* Does it resist for a fixed amount irrespective of enhancing skills?
-- Very probably not. We know that both potency and duration depend on skill for bar-element spells, so it is probably the same for status spells.
* Does it scale (linearly or otherwise) with enhancing magic to the previous enhancing cap of 300? Does it scale to the new cap of 500?
-- It likely scales to the cap of 500. If you look at the duration equation, it doesn't even take off from the floor until something like RDM's level 72 skill cap. As far as I know, the equation was added when they raised the cap to 80. If they were going to add a new duration equation, why would they not add a potency equation as well?
* Does say, bar-paralysis reduce the % chance of being paralyzed? Does it even effect the potency of the ailment?
-- It is almost certainly magic evasion and has no effect on potency. Barsleep does not reduce sleep duration or make you any less slept. Barbind and Barsilence are two other that can't even decrease potency. You could test this with Barblind the easiest. I assume it is magic evasion because Barstatus spells are incredibly useless in some places (think of casting Barsleepra when fighting mandies in Kazham) but very useful in other places (see below) which is what one would predict if it was Magic Evasion.
* Is there an efficient reason to even use them in the first place? (with the exception of bar-amnesia; as it seems more efficient to cast the appropriate -na) -- I use Barparalyra when fighting Reinforcement monsters in Salvage. Combined with Barblizzara, I can generally melee them to death with 1-2 Ice Spikes paralyze procs at most. Flooring ice spikes proc rate like this makes the frequency of paralyze from it worth Paralyna-ing, unlike when it is a near-100% proc rate before buffs.
* Do the bar-element spells have a
greater chance of reducing or resisting elementally attuned ailments rather than the appropriate bar-ailment spell?

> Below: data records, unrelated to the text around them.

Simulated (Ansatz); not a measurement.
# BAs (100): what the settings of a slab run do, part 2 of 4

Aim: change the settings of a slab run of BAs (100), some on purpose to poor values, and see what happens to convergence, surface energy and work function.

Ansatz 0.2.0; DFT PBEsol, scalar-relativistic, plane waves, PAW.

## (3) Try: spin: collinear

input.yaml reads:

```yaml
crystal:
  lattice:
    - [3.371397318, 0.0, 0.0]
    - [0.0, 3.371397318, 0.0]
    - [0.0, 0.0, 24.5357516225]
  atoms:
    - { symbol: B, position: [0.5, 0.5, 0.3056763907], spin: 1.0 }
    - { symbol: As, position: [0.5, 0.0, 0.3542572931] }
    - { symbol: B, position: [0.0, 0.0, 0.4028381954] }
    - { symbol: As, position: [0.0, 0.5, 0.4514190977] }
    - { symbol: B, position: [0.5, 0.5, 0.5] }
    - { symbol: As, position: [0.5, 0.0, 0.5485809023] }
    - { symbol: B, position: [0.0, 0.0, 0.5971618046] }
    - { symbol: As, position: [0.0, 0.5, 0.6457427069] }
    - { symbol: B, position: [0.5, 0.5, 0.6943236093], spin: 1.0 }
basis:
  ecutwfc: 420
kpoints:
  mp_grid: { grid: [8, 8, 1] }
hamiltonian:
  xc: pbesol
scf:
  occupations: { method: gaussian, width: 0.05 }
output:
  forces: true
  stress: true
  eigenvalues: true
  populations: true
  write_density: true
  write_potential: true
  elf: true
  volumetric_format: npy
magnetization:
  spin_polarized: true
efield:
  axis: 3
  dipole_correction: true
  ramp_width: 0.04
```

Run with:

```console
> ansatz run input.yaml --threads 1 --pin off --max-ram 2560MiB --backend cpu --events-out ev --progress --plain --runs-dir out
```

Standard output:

-- This would likely depend on their relative potencies, which there has been no testing (that I know of) on.
* Are bar-ailment effects multiplicative or additive to bar-element spells?
-- Additive probably, in the most direct sense (adding magic evasion) as far as their effects on resistance, it's going to be something more like the left graph on this
page. When you add magic evasion, you are moving yourself from the right to the left, which means "no resist" situations are less likely to happen down to whatever the floor is. If you had a 50% resist rate on a 1-state (linear) debuff with the Bar-element spell and then you stack the bar-status spell on for another 50 MEvasion, you will reduce the land rate to 25%. If you look at the graph a little harder, you can see that for 2-state debuffs like Sleep (or 3~4 state ones) this would be an even more dramatic effect.
* Are bar-ailment effects multiplicative or additive to Resist {ailment} job abilities?
-- They are very likely separate. When Resist traits proc, they say "Resist!" in the log. This proc rate appears to be independent of monster level vs. yours and pretty much any other factor I can think of, which is very different from the Mandy example above. You also do not see any "Resist!" messages when you are resisting stuff with barstatus spells.